Prophecy

Creating is an incredible journey that can open the door to a new universe" This is a rare, intimate exploration of a single oil painting and the first major film to reveal the motive and techniques behind each stroke of paint as the artist creates.

Take a gander at Peter Howson’s exquisite painting “Prophecy,” for this might be the only time you will see it. The grand canvas of the big screen provides a wonderfully unique view of the making of a masterpiece as director Charlie Paul observes the Scottish artist in his element. The doc chronicles the creation of Howson’s “Prophecy” from conception through completion. It offers an immersive glimpse into the painstaking commitment to the artistic process and an intimate insight into the man behind a great work of art.

Paul’s doc notes that most of Howson’s paintings find their ways into private collections and—spoiler alert—“Prophecy” is no exception. Thanks to the power of the camera, though, Howson lets the public witness his artistic process as he creates the painting over the course of several months and guides the doc through every idea and every brush stroke that transforms the work along the way. Prophecy documents the making of a grandly ambitious canvas and it’s much in the vein of the recent arts Hieronymus Bosch doc Bosch: Garden of Dreams as it uses the benefit of a feature-length running time to unpack a dense and richly detailed work of art.
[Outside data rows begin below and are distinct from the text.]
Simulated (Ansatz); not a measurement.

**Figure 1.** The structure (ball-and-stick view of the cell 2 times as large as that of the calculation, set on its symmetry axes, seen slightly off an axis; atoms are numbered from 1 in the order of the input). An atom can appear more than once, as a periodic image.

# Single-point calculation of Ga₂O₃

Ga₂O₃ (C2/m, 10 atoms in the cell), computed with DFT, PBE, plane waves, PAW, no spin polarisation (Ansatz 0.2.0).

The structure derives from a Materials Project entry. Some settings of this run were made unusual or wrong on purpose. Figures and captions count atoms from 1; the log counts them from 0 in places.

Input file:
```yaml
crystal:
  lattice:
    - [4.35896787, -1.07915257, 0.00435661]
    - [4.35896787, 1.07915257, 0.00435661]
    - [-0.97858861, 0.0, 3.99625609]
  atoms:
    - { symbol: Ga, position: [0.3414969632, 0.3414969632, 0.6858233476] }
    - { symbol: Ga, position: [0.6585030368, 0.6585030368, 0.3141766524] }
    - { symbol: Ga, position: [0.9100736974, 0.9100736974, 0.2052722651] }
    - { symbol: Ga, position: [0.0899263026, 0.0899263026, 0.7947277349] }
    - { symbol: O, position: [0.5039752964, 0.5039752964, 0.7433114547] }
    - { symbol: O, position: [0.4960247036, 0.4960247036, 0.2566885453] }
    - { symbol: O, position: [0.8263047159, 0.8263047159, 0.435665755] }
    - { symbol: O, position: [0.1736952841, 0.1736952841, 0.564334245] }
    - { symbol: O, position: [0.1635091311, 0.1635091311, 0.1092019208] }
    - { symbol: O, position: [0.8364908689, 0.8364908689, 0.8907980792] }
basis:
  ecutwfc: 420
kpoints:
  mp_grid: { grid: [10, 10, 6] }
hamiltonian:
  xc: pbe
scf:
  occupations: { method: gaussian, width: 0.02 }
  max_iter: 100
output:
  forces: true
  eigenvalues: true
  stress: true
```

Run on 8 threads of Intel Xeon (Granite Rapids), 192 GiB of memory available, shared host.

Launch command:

Both Prophecy and Bosch focus on artworks that are layered with exquisite detail. Howson’s painting is a vision of the future. It’s an orgy of ominous despair and violence with a canvas populated with awestruck figures and a television that fizzles with the American flag on its airwaves. Both paintings aspire to something divine. Howson explains to Paul how his connection to God fuels his work, noting that his relationship with God is the most important one in his life. He draws upon his influences, some of which are more obvious than others are as they range from da Vinci to Tin Tin, as he explains the elaborately prophetic scene of action that begins as nothing other than a gingery orange square painted in swathes of colour as fiery as TinTins’ hair.